I've been involved in quite a bit of repair work over the last decade, from beer money jobs in the shed out back, to some multimillion dollar plant overhauls, and remachining a casting from scratch on a tracer has never come up.

I would have my doubts that you could hold 1 or 2 thou on a 60yr old tracer, even with a pattern, but I'm certainly no expert on trying to make that work.
 
Thanks very much for the inputs. I didn’t realize it was ballscrew - yeah that would be problematic for my purposes. Looks like time it might be time to drop it... wasn’t where I was headed when I posted this, but exactly why I posted in the first place. Thanks again.
 
Gotta have a pattern, I'm not sure how you would drive one accurately without a template.
We made templates out of plate with bluing, a scribe, the bandsaw, and a belt sander. Maybe press the Bridgeport into service. That was 2d tho.

Had a tracer lathe, too. Mmm, I love the smell of Trimsol on a hot day. Might have emphysema but by god, there's no rust on these lungs :)

I've been involved in quite a bit of repair work over the last decade, from beer money jobs in the shed out back, to some multimillion dollar plant overhauls, and remachining a casting from scratch on a tracer has never come up.
I was thinking of a 3d Gorton and crappy old broken stuff from antique cars and motorcycles. It'd actually be faster than trying to create a CAD model, and no shrinkage problems like making patterns, glue the borken parts together, add a little Bondo, sand it smooth and away ya go. A little bit of artificial casting-sand effect from a needle scaler maybe then here's your invoice, sir.

Probably wouldn't pay the rent in a bigtime shop with Hermles to pay for, but a guy in the garage in a low-rent district, should make some money and be interesting and fun, too.
 
Thanks very much for the inputs. I didn’t realize it was ballscrew - yeah that would be problematic for my purposes. Looks like time it might be time to drop it... wasn’t where I was headed when I posted this, but exactly why I posted in the first place. Thanks again.

Whether you - or the next owner..

There are plenty of needs for "close is good enough" complex-curved 3-D items that tracer-mill work might simply do the prepping of a complex shape for hand fitting and finish.

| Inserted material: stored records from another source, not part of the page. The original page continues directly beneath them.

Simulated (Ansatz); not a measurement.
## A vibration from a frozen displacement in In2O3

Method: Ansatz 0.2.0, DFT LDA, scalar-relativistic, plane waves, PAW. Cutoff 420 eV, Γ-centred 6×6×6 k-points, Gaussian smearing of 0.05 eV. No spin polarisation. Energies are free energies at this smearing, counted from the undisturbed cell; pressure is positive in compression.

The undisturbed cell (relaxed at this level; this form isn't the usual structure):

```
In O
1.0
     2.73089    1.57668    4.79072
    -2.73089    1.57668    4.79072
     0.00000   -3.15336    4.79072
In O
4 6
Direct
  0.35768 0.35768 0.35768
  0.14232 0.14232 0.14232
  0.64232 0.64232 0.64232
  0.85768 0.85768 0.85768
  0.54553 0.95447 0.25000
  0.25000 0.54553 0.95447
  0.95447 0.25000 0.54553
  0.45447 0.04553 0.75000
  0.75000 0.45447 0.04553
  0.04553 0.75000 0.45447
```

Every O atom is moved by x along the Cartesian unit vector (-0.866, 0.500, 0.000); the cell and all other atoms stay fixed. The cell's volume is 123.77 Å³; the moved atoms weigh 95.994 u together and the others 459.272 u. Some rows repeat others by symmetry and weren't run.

Custom grips and handles, for example.

Not necessarily canes, walking sticks, firearms, speed shifters, or knives, be they Sushi-chef or dream-about-it-combat with aliens and Zombies, but those, too.

Custom fitted boxes and cases for uber-fine goods is another complex curve one where close is good enough at doing the scut work. Or maybe ALL of it?

Big World. Large population. You don't need an item EVERYBODY will buy.

The Big Box buyers will just have the mass-market s**t cast or molded out of Chinesium and undersell your ass every single time. They may not net much, per-each. They MUST make it up in volume. Custom maker is the reverse.

"Hit em where they ain't"

Wee Wille Keeler .. copied by General Douglas MacArthur
 
We made templates out of plate with bluing, a scribe, the bandsaw, and a belt sander. Maybe press the Bridgeport into service. That was 2d tho.

Had a tracer lathe, too. Mmm, I love the smell of Trimsol on a hot day. Might have emphysema but by god, there's no rust on these lungs :)


I was thinking of a 3d Gorton and crappy old broken stuff from antique cars and motorcycles. It'd actually be faster than trying to create a CAD model, and no shrinkage problems like making patterns, glue the borken parts together, add a little Bondo, sand it smooth and away ya go. A little bit of artificial casting-sand effect from a needle scaler maybe then here's your invoice, sir.

Probably wouldn't pay the rent in a bigtime shop with Hermles to pay for, but a guy in the garage in a low-rent district, should make some money and be interesting and fun, too.

Ha, yeah I have had crap in my lungs all winter, ready to get the big doors open again.

My Gorton was a 3d version. But I'm pretty fast in solidworks, so the models arent too time consuming to generate. My problem was all the customers that would want to repair some crappy old part would show up with a 12 pack that didnt even cover tooling cost. Imagine all the old junk your mom, or grandma, or mother in law has tucked away on the healing shelf that needs fixed.

I'm pretty low rent, but I'd love to add a Hermle someday. Still chugging away on an old Yasnac Tree 1260 (for sale) for most of my odd ball 3d work at the moment.
 
My Gorton was a 3d version.
If you say it was a 2-30 I'm gonna turn green from envy.

But I'm pretty fast in solidworks, so the models arent too time consuming to generate.
Not the same, though. Even if it was as fast, the shape wouldn't be handmade. You can tell. Computer-generated parts stick out like a sore thumb on human-generated assemblies. And then you have all the hassle and expense of keeping an old clunker alive, or the cost and resulting high prices of buying new.

If'n I wuz to go into this again (which I'm not) I'd prefer the tracer over nc.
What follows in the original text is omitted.